Run Ollama on Linux: The Definitive Guide

laptop_mac macOS Sonoma Intermediate schedule 8 min read
Author by Alex Rivera • May 14, 2024

Linux is the native home of machine learning. Running Ollama on Ubuntu or Debian gives you the absolute lowest latency and the best possible driver integration for NVIDIA and AMD GPUs.

Introduction

Ollama provides a 1-click install script for Linux that not only downloads the binary but automatically configures a systemd background service. This means your local AI API will start automatically when you boot your server or desktop.

Prerequisites

Before installing Ollama, ensure your GPU drivers are correctly installed.

For NVIDIA GPUs:

Terminal
# Install proprietary NVIDIA drivers and CUDA toolkit
sudo apt update
sudo apt install nvidia-driver-535 nvidia-cuda-toolkit
nvidia-smi  # Verify drivers are working

For AMD GPUs: Ollama supports AMD graphics cards via the ROCm platform. Ensure you have the latest amdgpu drivers installed for your specific distribution.

Step 1 Installation

The official installation script handles everything for you. Run this in your terminal:

Terminal
curl -fsSL https://ollama.com/install.sh | sh

During installation, the script will automatically detect your NVIDIA or AMD GPU and download the appropriate acceleration libraries.
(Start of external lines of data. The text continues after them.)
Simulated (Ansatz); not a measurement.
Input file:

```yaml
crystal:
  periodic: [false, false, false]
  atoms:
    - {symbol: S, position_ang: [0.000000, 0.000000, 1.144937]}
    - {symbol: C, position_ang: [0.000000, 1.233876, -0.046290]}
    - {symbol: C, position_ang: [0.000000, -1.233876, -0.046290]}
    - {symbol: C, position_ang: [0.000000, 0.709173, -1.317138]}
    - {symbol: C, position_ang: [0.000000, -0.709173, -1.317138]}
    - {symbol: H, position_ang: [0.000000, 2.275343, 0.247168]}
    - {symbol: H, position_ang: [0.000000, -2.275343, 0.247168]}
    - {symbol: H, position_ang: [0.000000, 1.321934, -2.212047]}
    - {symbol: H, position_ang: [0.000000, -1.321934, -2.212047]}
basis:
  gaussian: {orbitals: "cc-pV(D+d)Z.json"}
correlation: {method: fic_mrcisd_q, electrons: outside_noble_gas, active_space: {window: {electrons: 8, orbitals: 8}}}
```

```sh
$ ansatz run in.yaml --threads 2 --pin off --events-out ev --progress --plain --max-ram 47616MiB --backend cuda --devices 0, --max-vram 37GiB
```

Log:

Step 2 Managing the Service

Ollama runs as a daemon. You can manage it using standard systemd commands:

Terminal
# Check if Ollama is running
sudo systemctl status ollama

# Restart the service (useful after pulling large models or updating drivers)
sudo systemctl restart ollama

# View live server logs
journalctl -u ollama -f

Step 3 Pulling and Running Models

Once the service is active, you can pull your first model and drop into the chat interface. Let's use Meta's Llama 3:

Terminal
ollama run llama3

To exit the interactive prompt, type /bye or press Ctrl + d.

Hardware Limits

Because Linux has very low OS overhead, you can squeeze larger models into your VRAM compared to Windows.

Your VRAM Max Model Size Recommended Models
8GB ~8B parameters Llama 3 (8B), Mistral (7B)
16GB ~14B parameters Qwen 2.5 (14B), Command R
24GB ~30B parameters Mixtral (8x7B)

If you exceed your VRAM, Ollama will gracefully offload the remaining layers to your system RAM, though generation speed will drop significantly.

Step 4 Network Access

By default, Ollama only listens on 127.0.0.1 (localhost). If you are running Linux on a headless server and want to access the API from your MacBook or Windows PC, you need to bind it to your local network IP.

Edit the systemd service:

Terminal
sudo systemctl edit ollama

Add the following lines:

Terminal
[Service]
Environment="OLLAMA_HOST=0.0.0.0"

Restart the service:

Terminal
sudo systemctl restart ollama

Your Linux AI server is now accessible from anywhere on your local network!